KEY DATA: Payrolls: 214,000: Revisions: +31,000; Private Sector: 209,000; Unemployment Rate: 5.8% (down from 5.9%); Hourly Wages: +0.1%; Year-over-Year: 1.9%
IN A NUTSHELL: “Though people are coming into the workforce and finding jobs, we still need hiring to be stronger before we will see wage gains accelerate and worker confidence improve.”
WHAT IT MEANS: The results are in and the labor market is close to being healthy but it is not there yet. While there was little bad news in the October employment report, we really cannot say that workers should feel great about conditions. While job gains were less than hoped for, the August and September increases were revised upward solidly, bringing net gains to 245,000. That is pretty solid. The revisions are critical because they are showing better growth than first reported. The initial job gain for August was 142,000, a disappointing performance. But that now stands at 203,000, a pretty decent number. It is likely that the upward revisions will continue, which means we have to focus on the previous months, not just the current month’s numbers. Over the past three months, job gains have averaged just under 225,000, a strong but not yet robust pace. Gains were across the board, including manufacturing, construction, retailing and even local government. So much for fiscal austerity. The problem remains wages. They rose modestly once again and the only thing that is keeping people afloat is the even slower rise in prices.

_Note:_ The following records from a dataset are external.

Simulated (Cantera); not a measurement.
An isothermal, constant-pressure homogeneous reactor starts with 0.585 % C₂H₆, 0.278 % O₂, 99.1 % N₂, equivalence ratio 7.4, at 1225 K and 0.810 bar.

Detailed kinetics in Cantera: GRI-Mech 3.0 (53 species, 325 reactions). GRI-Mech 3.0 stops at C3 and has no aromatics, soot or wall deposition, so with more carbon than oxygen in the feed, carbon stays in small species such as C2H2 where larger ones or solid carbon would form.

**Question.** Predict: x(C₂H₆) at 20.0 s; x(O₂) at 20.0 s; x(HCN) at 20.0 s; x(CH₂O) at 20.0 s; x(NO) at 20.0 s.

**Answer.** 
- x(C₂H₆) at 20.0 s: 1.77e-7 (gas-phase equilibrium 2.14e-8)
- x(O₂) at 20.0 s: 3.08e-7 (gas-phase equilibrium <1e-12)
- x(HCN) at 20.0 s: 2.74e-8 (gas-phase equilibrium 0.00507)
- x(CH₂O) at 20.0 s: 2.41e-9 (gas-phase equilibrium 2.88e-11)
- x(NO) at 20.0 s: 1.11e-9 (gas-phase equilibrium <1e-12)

The unemployment rate declined to its lowest level since July 2008. All components were strong as the labor force grew, unemployment dropped and the labor force participation rate rose. One detail popped out: The teenage unemployment rate was 18.6%. Teens comprise only 3.7% of the labor force but 12.1% of those unemployed. The unemployment rate for those 20-years and older was 5.3%. To make a big dent in the unemployment rate, we have to cut the teenage rate a lot more. However, when it comes to labor shortages, teenagers are not the target hiring group, so we should keep a closer eye on the over-20 unemployment rate.
MARKETS AND FED POLICY IMPLICATIONS: Almost all the economic numbers point to an improving labor market and economy. So, why did the electorate throw the Democrats out on Tuesday? They blamed them for a “weak” economy and they were not really wrong. The economic number that matters most to the average worker is income, not GDP or labor force participation rate. Politicians and economists can debate those other data all they want, as long as wage gains are minimal, people will feel sour about the economy. So let’s stop talking about jobs and start talking about income. If anyone has any idea how to grow workers incomes other than reaching a point of labor shortages, let me know. Thankfully, we are getting there and the unemployment rate is nearing full employment. Wage gains will have to follow, but getting businesses to accept that reality may take a lot longer now than in the past. That time frame is something the Fed members will be puzzling over, as it holds the key to Fed policy.